So what is the current WD/Cauldron scenario war game situation and what are the implications? The fact is that the Axis has not lost any ground units by combat since the scenario’s May II 42 Desert Cauldron start date and has so far recently avoided heavy air losses. The past several turns the Axis has been able to gradually but steadily withdraw westwards from its earlier Sidi Barani desert front line away from the strengthened British 8th Army, apparently successfully doing so by covering its desert front line shield with a protective harassment muffler and maintaining over the desert front line zone a fighter umbrella and some potential DAS air reserves. This tactic can be maintained as long as there is a sufficient quantity of existing airfields to base the rather large Axis Western Desert air fleet in its current essentially defensive mode for the desert front line. In the existing war game reality of an impending Allied Torch invasion of French NW Africa and an advancing strengthened 8th Army, the Axis can perhaps maintain the current situation, assuming no mistakes and/or perhaps no sudden Allied lunges right up against the Axis desert front line, until backing up to Bengazi. Then a decision will have to be made to either take a stand at Bengazi and risk splitting the Afrika Korps into two fractions: a Bengazi defensive enclave and a Tripoli blocking force continuing to retreat westwards as best it can, beginning perhaps in the Agedabia vicinity, or else abandoning Bengazi and continuing to retreat en masse towards Tripoli with essentially the entire Afrika Korps force. The Axis player currently believes that not hotly pursuing the retreating Allied forces up to its original El Alamein vicinity “stop line” at 1818-1819-1820, and thus not ever outrunning the Axis air force’s fighter and DAS umbrella, is one of the key reasons the Afrika Korps is currently basically intact and not yet shattered and decimated.

German Turn

In the initial phase the Axis rebuilds the aborted Ger He 111H4 bomber and an eliminated It MC 200 and an aborted CR 42AS. The two outdated It fighters are retrieved because there is not much else available in the Italian air replacement boxes. These ARP builds leave the Ger three and the It with four ARPs left. At Bengazi the It 0-6 const III 10A begins its second turn building the fort there. Near the end of the initial phase the Allied player sends out harassment missions to 0918, 0922, and 0923, evidently to cover his desert front line stacks at Matruh, 1019, 1020, and 1221. None are within interception range of Axis fighters.
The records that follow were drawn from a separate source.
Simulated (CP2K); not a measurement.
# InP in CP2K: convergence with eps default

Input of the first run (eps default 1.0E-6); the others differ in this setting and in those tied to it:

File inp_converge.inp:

At the Axis turn’s start the Malta Status is 5. First thing in his movement phase the Axis player sends the rebuilt He 111H4 based at Tripoli on a Malta Status strat bombing night air mission against the Valletta hex and scores a hit. The Heinkel bomber successfully returns to base at Tripoli. Then two Ju 88A4s at Bengazi stage westward to the 3-cap permanent air field at coast road hex 1527 and from there also fly a Malta Status strat bombing night air mission, but both miss the Valletta bombing target. One of the Ju 88A4s is aborted when it crash lands upon returning to base at 1527. During the sea movement segment of his movement phase the Axis gets the It arm XX HQ unit 131 and the 2-10 mot inf III 5B across the Cent Med to Tobruk harbor, but the It air lndg HQ unit 80 LS is forced to return to the Mainland Europe off-map holding box by the Allied Cent Med anti-shipping forces die rolls. However, the Axis player gets lucky die rolls and successfully sea transports the turn’s It and Ger arm RP’s across the Cent Med to the Tripoli harbor at hex 18A:0121. Using his three RE Cent Med sea transport ability, the Axis player transports 1 ½ Ger arm RE’s stored at Bengazi to the Tripoli port hex using coastal shipping to evade the Allied Cent Med anti-shipping sea transport die rolls. Using all his available Ju 52s, the Axis air transports a step of attack supply from Mainland Europe to the 3-cap air field one hex south of Tripoli at 81A:0122 and also air transports three more Ger inf RP’s from Bengazi to the Tripoli hex air field. Back at the Mainland Europe off-map holding box are two Ger inf RP’s, an It inf RP, the broken down It air lndg XX 80 LS, and a step of attack supply. In Libya are eight steps of attack supply and two resource points. Meanwhile the Ger 0-8 const III Afr moves one hex into Bardia, spends 6 MP’s there to inflict 2 port damage hits, and spends its remaining MP to move to 19A:0217, where it ends the turn stacked there with the It 2-3-8 art III 16C and the Ger 2-8 inf III 382. The It const III 5A, beginning the movement phase at Agedabia, ups the 1-cap permanent airfield there to a 3-cap and ends the movement phase at road hex 3228.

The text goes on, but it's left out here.